CALGARY — First-degree murder charges against purported gang leader Nick Chan have been stayed by the Crown for a second time.

Chan, 41, had been charged with first-degree murder, conspiracy to commit murder, and directing a criminal organization in connection with the 2009 death of Kevin Anaya but the charges were originally stayed in April 2017 by a Calgary judge.

The Alberta Court of Appeal overturned the decision and a new trial was ordered for Chan.

A statement from the Ministry of Justice says further evidence was received from Calgary police which “caused the Crown to evaluate its case and led to the determination that the prosecution of Nick Chan for the murder of Kevin Anaya no longer met the Crown’s standard for prosecution.”

“This was a difficult decision as the Alberta Crown Prosecution Service believes there is a strong public interest in pursuing any offences that appear to arise from the conflict between rival gangs,” reads a statement from the Alberta Justice.

“This investigation was part of a larger investigation undertaken by the Calgary Police Service called Operation Desino. It resulted in the conviction of numerous persons associated to this gang conflict and resolved numerous serious offences including a number of homicides.”

Calgary police released a statement, saying they are “disappointed” by the decision.

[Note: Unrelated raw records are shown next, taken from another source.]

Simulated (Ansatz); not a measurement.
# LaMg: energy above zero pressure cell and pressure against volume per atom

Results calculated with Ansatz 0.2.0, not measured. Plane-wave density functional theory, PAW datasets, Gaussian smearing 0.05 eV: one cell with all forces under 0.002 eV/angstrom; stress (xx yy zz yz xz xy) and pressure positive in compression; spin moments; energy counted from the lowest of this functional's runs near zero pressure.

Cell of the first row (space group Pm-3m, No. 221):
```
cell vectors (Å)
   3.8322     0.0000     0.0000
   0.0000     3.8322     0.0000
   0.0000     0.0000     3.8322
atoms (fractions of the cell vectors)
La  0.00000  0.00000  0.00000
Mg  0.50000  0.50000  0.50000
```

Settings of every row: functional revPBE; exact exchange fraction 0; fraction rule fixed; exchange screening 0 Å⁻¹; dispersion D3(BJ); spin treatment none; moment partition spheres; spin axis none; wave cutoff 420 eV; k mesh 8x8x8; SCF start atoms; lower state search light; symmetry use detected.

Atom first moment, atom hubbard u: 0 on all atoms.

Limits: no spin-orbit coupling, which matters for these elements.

“Despite the recent stay, the Service would like to acknowledge the exceptional work of the Operation Desino investigative team. This group worked tirelessly to bring justice to the families of those killed. Nearly a dozen men were charged and convicted with eight homicide or homicide-related offences as part of Operation Desino and its several spin-off investigations,” it read.

“Investigations into organized crime are complex and costly and are difficult to bring to prosecution. We are proud of the investigative team and its tenacity throughout this more than six-year operation.”

The statement adds the case against Chan will remain open.

“And investigators encourage anyone with information to come forward,” it read.

“We know that the passage of time often leads to the changing of allegiances and those who may have remained silent may come forward with critical information.”

A justice studies professor at Mount Royal University says the development in the case comes as a surprise.

"This was such a high profile case that I think when a high profile case is stayed, you kind of are taken aback and left wondering what would have led to the stay," said Doug King.

However, King says stays aren't uncommon in the justice system.

"About 35 per cent of all criminal charges in Canada ultimately end up in withdrawing the charge or staying the charge," he adds."When we're talking about murder, first-degree, second-degree murder, the burden of proof rests with the Crown to prove that the individual intended to cause the murder or intended to arrange the murder."

Just because the murder charge has been stayed doesn't mean Chan is getting away with a crime, King says.

"I'm a supporter of our Canadian Charter of Rights and Freedoms which argues that a person is innocent until they are proven guilty in the court of law, so Mr. Chan is innocent until the Crown can prove it beyond a reasonable doubt."

Chan is purported to have been the head of the Fresh Off the Boat (FOB) gang which was involved in a bloody war with rivals, the Fresh Off The Boat Kilers (FK) that saw more than 20 people killed in the early 2000s.

The decision to stay the charges was made Oct. 1.

As with all stayed charges, the Crown has one year to potentially reactivate them.